U.K. Said to Name Andrew Tyrie Chairman of Competition Watchdog

(Bloomberg) -- Andrew Tyrie, one of the most senior Conservative lawmakers until quitting Parliament last year, is to be named chairman of the U.K. Competition and Markets Authority, taking over as the agency prepares for increased powers after Brexit, a person familiar with the matter said.

The appointment of the 61-year-old will be announced Wednesday by Business Secretary Greg Clark. Tyrie was chairman of Parliament’s Treasury Committee and represented Chichester in southern England before leaving office. He campaigned against leaving the European Union during the referendum, and voted against Prime Minister Theresa May’s Brexit plan last year.
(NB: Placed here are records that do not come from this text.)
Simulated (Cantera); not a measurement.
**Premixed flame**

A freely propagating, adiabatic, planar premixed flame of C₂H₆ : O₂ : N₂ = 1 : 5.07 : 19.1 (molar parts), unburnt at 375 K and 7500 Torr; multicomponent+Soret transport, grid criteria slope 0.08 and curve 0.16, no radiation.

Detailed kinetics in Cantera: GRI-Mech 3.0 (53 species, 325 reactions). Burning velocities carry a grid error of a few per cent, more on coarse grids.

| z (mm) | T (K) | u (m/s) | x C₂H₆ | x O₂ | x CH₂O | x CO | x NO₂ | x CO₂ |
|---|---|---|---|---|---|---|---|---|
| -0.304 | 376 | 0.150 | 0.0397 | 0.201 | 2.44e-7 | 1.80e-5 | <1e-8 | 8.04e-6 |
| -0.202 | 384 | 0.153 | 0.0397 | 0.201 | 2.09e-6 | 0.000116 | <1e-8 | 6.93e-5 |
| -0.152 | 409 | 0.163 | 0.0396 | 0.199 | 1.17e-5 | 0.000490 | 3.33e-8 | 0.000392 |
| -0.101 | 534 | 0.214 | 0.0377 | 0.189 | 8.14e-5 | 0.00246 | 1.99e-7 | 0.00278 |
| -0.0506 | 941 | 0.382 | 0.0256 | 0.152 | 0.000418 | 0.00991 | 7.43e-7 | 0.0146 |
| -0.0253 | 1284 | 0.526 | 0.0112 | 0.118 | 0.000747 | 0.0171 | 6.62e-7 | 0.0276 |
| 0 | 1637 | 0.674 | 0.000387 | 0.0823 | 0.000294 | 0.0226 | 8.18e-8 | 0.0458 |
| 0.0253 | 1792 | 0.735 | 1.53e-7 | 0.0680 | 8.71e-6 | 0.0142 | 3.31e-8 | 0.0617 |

The CMA will take over some of the roles now done by European Commission antitrust regulators, and has gotten increased funding to help prepare for next year’s exit from the bloc. As head of the cross-party panel that scrutinizes the U.K. Treasury and financial regulators, Tyrie made a name for himself by criticizing bankers following the 2008 crisis and Libor-rigging scandal, and for often leading testy exchanges with finance ministry and central bank officials at committee hearings.

Tyrie replaces David Currie, who said in September he would step down to allow the next chairman to take over with time to prepare for an expected surge in workload with the March 2019 departure from the EU. Tyrie’s appointment was reported earlier by Sky News.

Merger Role

The CMA is looking at mergers including the battle between Rupert Murdoch’s 21st Century Fox Inc. and Comcast Corp. over Sky Plc, the big European pay-TV service. EU regulators approved 21st Century Fox’s bid last April, but U.K. regulators continue to assess it as part of a separate media plurality review. Comcast topped Murdoch’s offer for Sky with a $31 billion bid in February.

Under Tyrie’s leadership, the Treasury Committee was a persistent thorn in the side of Britain’s economic elite. In 2012, then-Chancellor of the Exchequer George Osborne was forced to reverse a budget measure imposing sales tax on Cornish pasties, a delicacy of the southwest region of England, in part because of scrutiny by the panel.

BOE Governor Mark Carney was a regular target, facing tough questions on everything from his early U-turn on forward guidance for monetary policy, to payment-system outages, to his reticence to clarify how long he wanted to serve in the role. Other central bank officials who endured his inquisitions included Gertjan Vlieghe, a policy maker and former Brevan Howard Asset Management economist who was forced to sell his stake in that partnership to avoid a conflict of interest.

Under his stewardship of the committee, Tyrie supervised the grilling of Bob Diamond over the Libor scandal and dismissed the testimony of the former Barclays Plc chief executive officer as “somewhat implausible.”

Tyrie was an adviser to two chancellors -- Nigel Lawson and John Major -- before he joined the European Bank for Reconstruction and Development in the 1990s. He was elected to Parliament in 1997 and became Treasury Committee chairman in 2010, before being reappointed in 2015.